I think I’m going to move the posts to Wednesday this semester since I teach two 2-hour classes on Tuesday/Thursday.

SP19 is Minimum Sum of Squares

SP20 is Kth Largest Subset and is very similar to our next problem.

**The problem: **Kth Largest m-Tuple. This is problem SP21 in the appendix.

**The description: **Given sets X_{1} through X_{m} that all contain positive integers, and integers K and B, are there at least K m-tuples (x_{1}, .., x_{m}) from X_{1} x X_{2} x … x X_{m} for which the sum of the elements in each tuple is at least B?

**Example: **Let X_{1} = {1,2,3,4}, X_{2} = {5,10}, X_{3} = {1,2}. Notice that the X’s can be different sizes, and can repeat elements.

If B = 15, then the only tuples that sum to at least 15 are {3.10,2), (4,10,1), and (4,10,2).

**Reduction: **The paper by Johnson and Mizoguchi presents the reduction pretty densely, but here is what I think they are saying: We’re going to use a Turing Reduction to solve the Partition problem, which means we’re given an instance of Partition, and assume we can call a subroutine to solve the Kth Largest m-tuple problem multiple times to solve the Partition instance. Recall that we can use Binary Search on multiple calls of the subroutine to determine (for example) how many tuples sum to some B or more. (We need multiple calls because the subroutine is a boolean one, just saying yes or no to a given instance).

**Updated reduction:**

This idea came from Said D. in the comments, and I wanted to make sure it got posted here because it’s so simple and elegant. If we are given a partition instance S = {s_{1}..s_{n}} and need to know if a subset sums to B (= half the sum of all of the elements in S), then the sets we create for the Kth Largest m-tuple instance are:

{s_{1}+1, 1}, {s_{2}+1, 1}, …(s_{n}+1, 1}

And we number the K-th Largest m-tuple is looking for is B+n. Each set will contribute 1 to the tuple sum no matter which element is chosen. It may also contribute s_{i} as well, corresponding to whether we “take” that element in the partition instance or not.

That’s way better than what I was trying to do. Thanks, Said!

**The rest of my not very good reduction:**

I’ll leave the rest up here for posterity, but this is way worse than Said’s idea above, and glosses over the fact that you can’t just use any elements you want as the sets- you need to set them up in a way that makes sure you don’t repeat elements when you choose the tuples.

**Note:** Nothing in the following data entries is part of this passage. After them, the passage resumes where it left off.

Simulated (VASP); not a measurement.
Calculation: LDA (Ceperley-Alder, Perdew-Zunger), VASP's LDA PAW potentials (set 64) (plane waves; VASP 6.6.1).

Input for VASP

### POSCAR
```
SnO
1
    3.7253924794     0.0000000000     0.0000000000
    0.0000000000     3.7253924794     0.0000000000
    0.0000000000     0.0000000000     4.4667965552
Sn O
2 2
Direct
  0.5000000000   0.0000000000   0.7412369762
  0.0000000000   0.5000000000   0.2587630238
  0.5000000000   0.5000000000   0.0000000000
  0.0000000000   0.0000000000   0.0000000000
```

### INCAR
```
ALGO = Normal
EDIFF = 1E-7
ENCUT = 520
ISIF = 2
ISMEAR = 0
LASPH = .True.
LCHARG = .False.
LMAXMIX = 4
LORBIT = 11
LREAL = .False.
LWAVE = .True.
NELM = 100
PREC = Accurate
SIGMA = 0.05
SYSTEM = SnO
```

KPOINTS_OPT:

So, in a manner similar to that used in the Kth Largest Subset reduction, we can find the number of tuples that sum to any B we want (including half the sum of all of the elements in the partition instance). The only tricky part is that our “subsets” are tuples of different sizes. So we need to run this algorithm multiple times:

- Are there are 1-tuples that solve the partition problem? (There are O(n) 1-tuples, so a binary search requires O(log n) calls)
- Are there any 2 tuples that solve the partition problem? (There are O(N^2) 2-tuples, so a binary search requires O(2* log n) calls)
- …
- Are there any m-tuples that solve the partition problem? (There are O(N!) n-tuples, so a binary search requires O(n * log n) calls)

Thus, we can do it in a polynomial number of calls to the K-th Largest m-tuple solver.

**Difficulty: **This is a little harder than the Kth largest subset reduction, which I gave a 5, so I’ll make this a 6.